1. How would you describe your job? I am the owner and chief stylist of DC Style Factory — one of the top personal styling companies in the DC metro area. We style hundreds of men and women in the DMV and beyond. Our team’s job is to provide ease to people’s lives through strategic, streamlined and stylish wardrobes.
2. What part of your job might surprise people? That it takes muscles – literally! We do a lot of hauling of racks, bags, hangers, boxes. We are on our feet nonstop. By the end of a day with clients, I fall into bed and am asleep within seconds.
3. What did you wear to your very first job interview? My first job interview was with the World Bank, and I wore an Ann Taylor suit. My first suit out of college!
4. What are the 3 qualities you look for when hiring someone? What I looked for two years ago and what I look for now are very different. I used to look for stylists and staff that had a passion, knowledge and interest in fashion and style. That is still a plus, but today, I look for a strong customer service background (people skills), strong organizational skills (project management), strong verbal and written communication skills, and experience in an professional environment (familiarity with office technology and software). The people skills are at the top of the heap. I told our Stylist Studio trainees this past winter, “I can always coach you up on personal styling and fashion, but you have to love people.” That one-on-one connection is more difficult to teach. I need anyone who joins our team to be able to hit the ground running.
5. What do you do when you’re feeling uninspired? Listen to ‘90s hip-hop!
6. What are your top 3 entrepreneurial tips?
Embrace the numbers. Keep track of your costs, income, etc. even if you are not making much at first. Know what you will owe in taxes at the end of the year. You don’t have an employer anymore who is withholding taxes.
Be consistent. If you deliver your product or service consistently, uniformly, and with excellence, people will come to rely on it.

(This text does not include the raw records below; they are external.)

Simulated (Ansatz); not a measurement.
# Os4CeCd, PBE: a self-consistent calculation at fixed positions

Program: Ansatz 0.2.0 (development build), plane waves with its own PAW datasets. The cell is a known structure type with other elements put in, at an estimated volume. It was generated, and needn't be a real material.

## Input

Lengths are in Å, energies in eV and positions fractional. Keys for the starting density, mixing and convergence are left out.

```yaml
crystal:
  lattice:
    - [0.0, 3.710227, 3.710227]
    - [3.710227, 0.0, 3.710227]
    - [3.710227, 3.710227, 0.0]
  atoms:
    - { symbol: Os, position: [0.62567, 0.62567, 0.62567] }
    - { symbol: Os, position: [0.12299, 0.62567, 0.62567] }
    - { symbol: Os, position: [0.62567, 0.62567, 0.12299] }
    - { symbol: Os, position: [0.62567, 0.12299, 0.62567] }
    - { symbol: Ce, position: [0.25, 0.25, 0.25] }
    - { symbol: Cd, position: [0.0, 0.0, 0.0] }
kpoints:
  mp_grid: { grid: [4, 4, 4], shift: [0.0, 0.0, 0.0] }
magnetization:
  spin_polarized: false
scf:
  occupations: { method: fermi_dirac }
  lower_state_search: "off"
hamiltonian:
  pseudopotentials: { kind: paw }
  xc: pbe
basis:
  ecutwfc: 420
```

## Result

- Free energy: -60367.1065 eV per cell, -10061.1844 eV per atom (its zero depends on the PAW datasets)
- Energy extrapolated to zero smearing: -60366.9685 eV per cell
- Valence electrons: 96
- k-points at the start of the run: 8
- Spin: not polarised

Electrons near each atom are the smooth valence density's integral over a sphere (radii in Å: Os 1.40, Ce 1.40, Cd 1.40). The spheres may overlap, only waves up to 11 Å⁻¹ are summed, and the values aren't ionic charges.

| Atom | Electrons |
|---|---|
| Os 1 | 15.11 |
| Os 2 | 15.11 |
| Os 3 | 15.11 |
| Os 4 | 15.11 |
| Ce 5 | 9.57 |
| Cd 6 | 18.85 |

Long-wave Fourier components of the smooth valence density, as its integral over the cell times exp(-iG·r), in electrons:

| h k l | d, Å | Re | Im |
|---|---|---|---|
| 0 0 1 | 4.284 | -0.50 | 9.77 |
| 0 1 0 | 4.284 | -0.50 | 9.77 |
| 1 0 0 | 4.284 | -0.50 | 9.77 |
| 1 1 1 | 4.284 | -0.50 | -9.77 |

Know everything. I don’t expect anyone else to know more than I do about my business. My assistants, interns and stylists have all been instrumental in moving DC Style Factory forward, but I still haul those bags of clothes. It’s important for me to be connected to every aspect of my business – even if I am delegating many projects and responsibilities to staff.
7. How did you get your idea or concept for the business? I wish I could say I had this big “ah-ha!” moment, but it was more recognizing an opportunity and running with it. There were two major events that lead to DC Style Factory. The first was opening my boutique almost 14 years ago! A friend wanted to sublet a small commercial space in Dupont Circle. My business partner and I jumped on the chance to start our own business. My entry into the world of style and fashion was through retail. The second was Stacy London. I had sold my share of the boutique and had gone back to freelance writing. A few customers from the boutique approached me about personal shopping. I said “yes” even though I had no clue what I was doing. I started with that handful of clients, and worked with any friends and family that would let me into their closets! I was still figuring out what my little business was going to look like when Stacy London happened. I joined her Style for Hire company, trained with her and learned from her. That was a turning point for DC Style Factory. I found purpose.
8. What was your mission at the outset? To elevate people’s confidence and provide ease to their lives.
9. How many employees? Three stylists, including myself, and one stylist assistant. We also usually have an intern at any given time.
10. How do you advertise your business? We rely on local and national press writing about us; referral business from past clients; events; and social media.
11. What are your company’s goals for 2017? Add to our styling team.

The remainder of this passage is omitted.